In my month of hopping around Europe and the Middle East I had only what I carried in a small suitcase and my Jansport backpack. I’ve had a few people ask me how I made that work and I promised them a blog about it. So… I’m not a travel expert but I’ve compiled a list of tidbits that I have found valuable and what I have found works for me; maybe it’ll work for you, too.
How I decided what goes in my bags:
- Packing for the arctic and the dessert in one go: L A Y E R S. In Iceland I wore leggings under my jeans and thermal undershirts. In Europe I was able to do without the base layers as long as I had wool socks and a hat (when biking, at least) and in Jordan I wore jeans and a jacket like I would in California. This made packing easier because because it cut down on the total number of items I took with me.
- I did pick up a lot of souvenirs and gifts as I wandered around, and I didn’t need an extra bag to get back home. My recommendation for how to do this is as follows: I planned in advance (kinda) and took gifts with me. Now, I was visiting family so I had people to take gifts to, but still.
- Also, don’t be afraid to leave things behind. I bought a lock for my storage space in Amsterdam and left it there, I left a pair of shoes in Jordan so I could bring pottery back to my parents. So, win some lose some. I’m happy with my wins.
- In that same vein, there are many things I didn’t bring with me. I counted on being able to acquire sunscreen for example, through purchase or borrowing and didn’t prioritize getting it in my luggage.
How I organized what was in my bags:
- In the suitcase I had basically nothing that security would ask me to take out. It was basically all clothing, a couple books, and other miscellaneous stuff
- I kept all electronics and toiletries at the top of my carry-on so I could just pull them out and not disassemble my whole bag (This seems really obvious, but it took me a while to figure out)
- I kept all my electronics, liquids, and valuables in my backpack/ on my person. That way, if my luggage got lost (which it did) I still had the essentials.
- With the exception of my phone, laptop and its cord, I kept all my electronics in my pencil case. Headphones, battery packs, even outlet converters were all in one pouch. Again, easy for security and easy for me to find on a plane or in a busy airport gate
- All my toiletries, including things that the airline probably wouldn’t ask me to remove from my bag was in a single plastic bag. That way, All the liquids and gels were ready for security checks, but then when I needed any of those things they were all in one place
- I had a suitcase that was small enough that some airlines would consider it a carry on. I was forced to check it for most flights, though (However, only one airline charged me)

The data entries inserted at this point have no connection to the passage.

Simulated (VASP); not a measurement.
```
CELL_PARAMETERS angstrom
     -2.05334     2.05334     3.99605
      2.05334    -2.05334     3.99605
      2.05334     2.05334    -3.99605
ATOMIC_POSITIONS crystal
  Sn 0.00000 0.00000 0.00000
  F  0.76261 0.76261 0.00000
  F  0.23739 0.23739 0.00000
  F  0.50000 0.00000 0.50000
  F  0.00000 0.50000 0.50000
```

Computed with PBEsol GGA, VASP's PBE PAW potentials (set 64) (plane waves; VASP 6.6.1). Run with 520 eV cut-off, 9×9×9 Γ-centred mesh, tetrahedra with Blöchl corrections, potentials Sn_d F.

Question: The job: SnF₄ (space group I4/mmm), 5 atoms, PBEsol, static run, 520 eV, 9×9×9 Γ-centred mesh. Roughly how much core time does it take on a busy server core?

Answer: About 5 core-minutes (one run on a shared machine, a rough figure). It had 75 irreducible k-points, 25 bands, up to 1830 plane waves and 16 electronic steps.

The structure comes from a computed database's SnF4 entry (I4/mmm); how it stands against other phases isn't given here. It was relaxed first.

Random facts about what I packed and how to multipurpose things:
- I take an empty water bottle in my carry on. Security won’t take it, there’s usually water fountains in the ~secure area~ and then I don’t have to pay ridiculous prices in airports or airplanes.
- I didn’t wear hoodies on any plane ride because I like to keep things in my pockets and the kangaroo pouches aren’t super secure.
- Larger coats double as blankets pretty well
- The purse/bag that I carried with my everywhere (that wasn’t an airport) is a little drawstring backpack. I’m a really big fan of it because no one can get into it without me knowing. I didn’t have to worry about pickpockets or thieves as much as I’ve heard some people do and it was very relaxing. Plus, it folds up into nothing when it’s time to pack it up.
Let’s see… what else. Here are some random (unsponsored) recommendations and anti-recommendations for anyone who’s curious:
- Aegean Air is great. They charged me for my checked bag, but everyone I talked to for that process was super friendly and helpful. I had two flights with them one afternoon/evening and one red-eye. They fed me on both. Pasta and baklava is the way to my heart, guys*
- Not a fan of Air France. They lost my bag and it was Iceland Air that helped me get it back.
- Clink Noord hostel in Amsterdam is great. It’s right across the river from Centraal Station, the staff are very helpful and friendly (They moved me out of my room it was necessary with very little hassle). They have everything you could need and are reasonably priced (I believe that Clink also has a hostel in London? Not sure how that one is, maybe ask Max)
- Danish Christmas lattes are wonderful. I don’t remember the name of the establishment where I got it or what was in it, but somewhere in the Copenhagen International Airport they can, and should, be found.
*the meals were also no additional cost
Thank you all SO MUCH for reading my blog! I hope you enjoyed reading it as much as I enjoyed writing it. Hopefully I’ll revisit this project one day. 🙂 ❤
By the way, dressing for Wadi Rum is basically the same as dressing for Iceland.